Fortunately for the recovery of the Prince of Wales, the treatment of typhus was now better understood than it had been but a few years before. "Ah!" the Queen said to me soon after this time, "had my Prince had the same treatment as the Prince of Wales, he might not have died!"—one of those sad, vain imaginings of "what might have been," common to us all, but on which the Queen was too wise to allow her mind to dwell.
The Queen had long ceased to have reason to complain of want of appreciation on the part of the people. On the contrary, it was enthusiastically shown whenever she was seen in public, and most impressively when she went in January 1872 to the thanksgiving service in St Paul's for the recovery of the Prince of Wales. Her letters are full of expressions of satisfaction at these demonstrations of public feeling. Thus she writes, for example, to me on the 10th of April 1872: "There never was a greater success or a greater exhibition of spontaneous loyalty than the Queen's visit to the East End the other day;" and a few days later (23rd April) she calls my attention to a similar display "at two very pretty military events which took place at Parkhurst last Thursday, and here [Osborne] yesterday, on the occasion of giving new colours to the 79th Cameron Highlanders," and of her acceptance from them of the old colours. "Their former chaplain," she adds, with her usual love of detail, "who has been fourteen years with them, and in Lucknow, came on purpose to bless the colours, which he did extremely well and touchingly. It is a splendid regiment."
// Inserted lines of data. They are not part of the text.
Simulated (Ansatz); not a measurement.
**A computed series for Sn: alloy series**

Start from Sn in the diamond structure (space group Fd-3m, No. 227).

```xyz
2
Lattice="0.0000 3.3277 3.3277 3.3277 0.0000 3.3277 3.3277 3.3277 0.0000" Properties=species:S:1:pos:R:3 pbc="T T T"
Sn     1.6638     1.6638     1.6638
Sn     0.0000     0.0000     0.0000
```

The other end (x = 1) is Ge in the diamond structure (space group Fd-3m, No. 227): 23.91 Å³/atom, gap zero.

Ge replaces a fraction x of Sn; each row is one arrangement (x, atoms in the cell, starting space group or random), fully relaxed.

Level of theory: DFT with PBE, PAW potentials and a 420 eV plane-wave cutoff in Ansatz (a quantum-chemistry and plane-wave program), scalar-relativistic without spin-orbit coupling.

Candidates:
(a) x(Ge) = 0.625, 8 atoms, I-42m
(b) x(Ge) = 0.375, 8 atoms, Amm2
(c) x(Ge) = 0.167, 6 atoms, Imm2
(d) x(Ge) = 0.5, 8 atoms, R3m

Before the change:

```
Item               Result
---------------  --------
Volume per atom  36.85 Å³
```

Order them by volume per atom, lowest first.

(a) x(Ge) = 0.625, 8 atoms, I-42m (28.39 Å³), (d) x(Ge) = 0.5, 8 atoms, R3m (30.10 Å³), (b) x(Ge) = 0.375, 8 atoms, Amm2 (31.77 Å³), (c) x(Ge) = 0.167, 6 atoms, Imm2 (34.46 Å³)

The great change in the public mind, which resulted in the fall of Mr Gladstone's Ministry at the beginning of 1874, took the Queen somewhat by surprise. "The result of the elections," she writes to me (10th February 1874), "is astounding. What an important turn the elections have taken! It shows that the country is not Radical. What a triumph, too, Mr Disraeli has obtained, and what a good sign this large Conservative majority is of the state of the country, which really required (as formerly) a strong Conservative party!"
Amid the turmoil of the elections which led to this important result a domestic incident took place—the Confirmation of the Princess Beatrice, which was communicated to me in the following letter (January 13, 1874):—
"The Queen cannot resist sending the lines which Mlle. Norèle wrote on her sweet Beatrice at her Confirmation. She did so look like a lily, so very young, so gentle and good. The Queen can only pray God that this flower of the flock, which she really is (for the Queen may truly say she has never given the Queen one moment's cause of displeasure), may never leave her, but be the prop, comfort, and companion of her widowed mother to old age! She is the Queen's Benjamin."
The prayer, we know, was granted. Mlle. Norèle's graceful lines form a worthy pendant to the charming picture presented in this letter. I give them with my own translation, as it pleased the Queen at the time:—
| "Seule, au pied de l'autel, | "Alone, at the Altar's foot, |
| Nous l'avons contemplée, | Thus was she seen, |
| Au bonheur immortel, | Humbly adoring, mute, |
| Comme un ange, appelée. | With looks serene. |
| De son front la candeur | Awe touch'd us, and we felt |
| Imprimait le respect, | How pure that sight, |
| Et toute sa blancheur | Fair lily! as she knelt, |
| Du lis avait l'aspect. | Robed all in white. |
| Son âme calme et pure | Within that holy spot, |
| Semblait en ce saint lieu | Her soul did seem |
| Oublier la nature, | To soar, all earth forgot, |
| Et monter vers son Dieu. | To the Supreme. |
| Seigneur, bénis sa foi, | Bless, Lord, the vow she pays, |
| Garde-lui ton amour, | Make her Thy care, |
| Que sa vie sous ta loi | So blest be all her days, |
| Ressemble à ce beau jour!" | Like this, and fair!" |
In the spring of 1874 the Queen suffered a great loss in the death of her devoted and most trusted friend, M. Silvain van de Weyer.
On the 24th of April she writes:—
"The Queen has felt much regret at poor Livingstone's fate, and we are now very anxious, alas! again about dear M. Van de Weyer.[20] She herself is very much overdone and overworked, and her nerves overstrained. Never did so many things come together as this winter and spring. On the 18th of May she hopes, D.V., to get off to the North for a month, and then really to get rest."